Saturday, 23 October 2010
Cracking Animation
First published in 1998, Peter Lord and Brian Sibley's Cracking Animation: The Aardman Book of 3-D Animation (known in America under the boring title of Creating 3-D Animation) has entrenched itself as a standard text on the subject of stop motion.
After a foreword by Nick Park and an introduction by Peter Lord, the book provides a history of stop-motion, starting with the predecessors of film animation - Muybridge photographs, zoetropes and so forth - before discussing model animation pioneers such as Arthur Melbourne Cooper and Ladislaw Starewich and their successors, amongst them George Pal, Ray Harryhausen, Alexander Ptushko, the Brothers Quay, Jiri Trnka, Jan Svankmajer, Postgate and Firmin, Henry Selick, Art Clokey and others, making for a concise and informative introduction to the medium.

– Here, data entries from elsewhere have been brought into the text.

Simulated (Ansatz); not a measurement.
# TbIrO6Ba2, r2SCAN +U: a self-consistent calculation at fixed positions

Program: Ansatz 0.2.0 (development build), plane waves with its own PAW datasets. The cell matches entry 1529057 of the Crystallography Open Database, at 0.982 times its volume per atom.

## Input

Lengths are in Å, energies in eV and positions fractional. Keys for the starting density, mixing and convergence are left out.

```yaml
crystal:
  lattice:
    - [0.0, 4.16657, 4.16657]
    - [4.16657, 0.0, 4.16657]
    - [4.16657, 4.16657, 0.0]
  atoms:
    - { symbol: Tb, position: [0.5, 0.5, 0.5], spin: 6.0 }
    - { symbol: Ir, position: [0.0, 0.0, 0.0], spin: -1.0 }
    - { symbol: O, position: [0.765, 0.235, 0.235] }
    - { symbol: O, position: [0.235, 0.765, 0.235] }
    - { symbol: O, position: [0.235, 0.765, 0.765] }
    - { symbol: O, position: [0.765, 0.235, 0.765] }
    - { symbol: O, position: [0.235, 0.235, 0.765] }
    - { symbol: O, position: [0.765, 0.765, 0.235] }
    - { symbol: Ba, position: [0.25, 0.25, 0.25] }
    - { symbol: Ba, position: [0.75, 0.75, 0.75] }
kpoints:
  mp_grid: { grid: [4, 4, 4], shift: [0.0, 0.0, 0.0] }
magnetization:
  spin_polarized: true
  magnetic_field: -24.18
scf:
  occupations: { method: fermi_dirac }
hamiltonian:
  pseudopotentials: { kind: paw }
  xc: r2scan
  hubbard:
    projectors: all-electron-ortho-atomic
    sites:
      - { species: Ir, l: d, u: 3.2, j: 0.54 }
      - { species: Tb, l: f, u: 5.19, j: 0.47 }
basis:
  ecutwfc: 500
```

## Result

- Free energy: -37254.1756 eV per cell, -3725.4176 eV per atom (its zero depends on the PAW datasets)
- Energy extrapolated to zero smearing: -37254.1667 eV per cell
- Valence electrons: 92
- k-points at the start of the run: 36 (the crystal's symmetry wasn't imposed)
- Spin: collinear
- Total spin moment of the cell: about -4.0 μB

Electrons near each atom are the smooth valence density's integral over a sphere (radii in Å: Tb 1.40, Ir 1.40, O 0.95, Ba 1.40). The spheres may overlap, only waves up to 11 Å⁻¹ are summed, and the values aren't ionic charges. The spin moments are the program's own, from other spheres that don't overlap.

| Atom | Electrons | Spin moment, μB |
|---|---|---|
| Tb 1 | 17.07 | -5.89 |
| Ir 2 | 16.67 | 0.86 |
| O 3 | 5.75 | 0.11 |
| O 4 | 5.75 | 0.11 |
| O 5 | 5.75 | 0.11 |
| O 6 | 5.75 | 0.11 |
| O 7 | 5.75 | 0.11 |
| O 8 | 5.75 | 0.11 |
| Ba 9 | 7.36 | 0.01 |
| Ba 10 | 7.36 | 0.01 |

The remainder of the book is an engaging mixture of how-to manual and behind-the-scenes book. Aardman's technical approaches are described at length in a manner clearly intended for people who want to animate themselves. The studio's model characters are shown being constructed from the armature up with advice on how to construct your own ("This Gromit consists basically of a ball-and-socket armature and a body made of fast-cast resin. Plastazote could also be used for the core of the body, which needs to be hard enough to be drilled for fixing the puppet's limbs to it"). Advice is also given on makes of camera, lighting techniques and so forth, and the book also gives introductions to blue-screen photography, the substitution method employed by George Pal. Alongside this are straightforward walkthroughs for such parts of animation production as lip-syncing and storyboarding.
All of this is illustrated with nearly five hundred illustrations covering everything from Wallace and Gromit to lesser-known Aardman productions such as TV adverts and early short films, ensuring that the book has value for Aardman fans with no plans to construct armatures for themselves themselves.
Inevitably, Cracking Animation soon began to date: two years after its publication the studio broke into the world of feature films, an area largely ignored by the book; meanwhile, the rise of computer animation led to a world where "3-D animation" took on a rather different meaning. And so, in 2004 the book was revised to include a lengthy section on the making of Chicken Run, coverage of CGI and Aardman's works in that area, an account of the making of the pixilated web series Angry Kid, a brief section on the Creature Comforts series and short bits on Flash animation and computer games. And now, in 2010, another revised edition - twenty-odd pages longer than the 2004 version, and fifty or so longer than the original - has been released.
Naturally, the newer Aardman productions are covered: Curse of the Were-Rabbit, A Matter of Life and Death, Shaun the Sheep and Timmy Time are all present and correct, as is Luis Cook's award-sweeping The Pearce Sisters, each earning 2-4 pages. Some of the studio's more recent advertising work is also included.
The 2004 edition's slightly vague "new directions for animators" has grown into a more solid section on web-based Flash animation and online games. Although perhaps a little out-of-place in a book on 3-D animation, these are still good introductions to the subjects and also welcome spotlights on an area of Aardman's work that tends to be overlooked in favour of the studio's trademark stop-motion.
A few new pages have been added to the stop-motion history chapter since the first edition; these focus mainly on Aardman's own productions, missing the opportunity to cover the likes of Fantastic Mr. Fox and Madame Tutli-Putli. A potted history of CGI is included but is, unfortunately, in places garbled and inaccurate and seems to have been a bit of rushed job, not up to the standards of the rest of the book.
But if there is any reason to be disappointed with the new edition, it is the removal of material. The overhaul of the 2004 edition's sections on CGI and Flash means that the behind-the-scenes looks at Big Jeff and a couple of CGI adverts are nowhere to be found in the latest edition. True, these are not amongst Aardman's flagship productions, but the development work was still interesting to see.
This aside, it's good to see an already strong book periodically improving itself. Anyone who wants an introduction to the history of stop motion in general and Aardman in particular should give it a look.